A Serbian Film (2010)
A movie (in)famous for its shocking and transgressive content before anything else. Let me preface that by saying that I've engaged with the art of film in all its different expressions for long enough that I'm past the point of being shocked, or indeed offended, by the content of a fictional movie. I might take offense with a movies ideology, but any depiction of a fictional baby being molested or a fictional man's eyesocket being penetrated (and yes, both of those are things that happen in Serbian Film) will never offend me the way many an allegedly family friendly's productions apologies for organizations like the CIA or various expressions of socially accepted bigotry will.

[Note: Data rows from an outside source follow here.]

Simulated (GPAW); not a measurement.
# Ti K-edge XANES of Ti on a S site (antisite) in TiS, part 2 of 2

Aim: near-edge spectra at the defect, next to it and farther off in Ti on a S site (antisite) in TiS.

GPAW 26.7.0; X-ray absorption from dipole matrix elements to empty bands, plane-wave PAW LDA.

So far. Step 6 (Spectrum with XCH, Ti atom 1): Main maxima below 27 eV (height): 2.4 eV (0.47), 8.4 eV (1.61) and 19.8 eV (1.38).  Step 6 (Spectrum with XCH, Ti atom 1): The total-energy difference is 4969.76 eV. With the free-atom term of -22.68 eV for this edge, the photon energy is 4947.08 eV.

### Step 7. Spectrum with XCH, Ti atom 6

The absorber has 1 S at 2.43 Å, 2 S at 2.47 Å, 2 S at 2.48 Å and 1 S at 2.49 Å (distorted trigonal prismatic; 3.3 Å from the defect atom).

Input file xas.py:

Personally, I think the most noble goal of film, or any art form, is the pursuit of beauty and awe as projected from its creators heart. That said, despite that personal point of view, I can respect, and to an extent appreciate, artists who explore ugliness and depravity within themselves and within society inside of a fictional framework. Which brings us to Srdan Spasojevic's A Serbian Film.
Serbian Film follows serbian porn actor Milos being offered a job for an amount of money great enough, we're told, to provide for his young family for the rest of their lives. Blinded by the promise of lasting financial security, he takes the offer from secretive producer Vukmir, introducing him to a world of pedophilia, necrophilia, snuff and incest. It's when Milos tries to escape from this world upon finding out what he's gotten himself into that the real cruelty starts.
Serbian Film sounds like an exploitation flick, and in most ways is, but there's a certain socially conscious ambition to it that it insists on. Forgoing the sleaze and grit of the American grindhouse, or the intimacy of french extremism, Serbian Film maintains a certain detachment from the vulgarity of its content. A lot of it is filmed like a Yorgos Lanthimos movie. It's infused not so much with the sensationalist thrills of a typical, hyper violent b-movie and more with an intense, but surprisingly calm, anger. Spasojevic has talked a great deal about how Serbian Film is meant to be understood as a satire on postwar Serbian culture and the serbian film industry. I don't know enough about either to make any conclusive statement on whether it succeeds as such, but its certainly attempting to be about something.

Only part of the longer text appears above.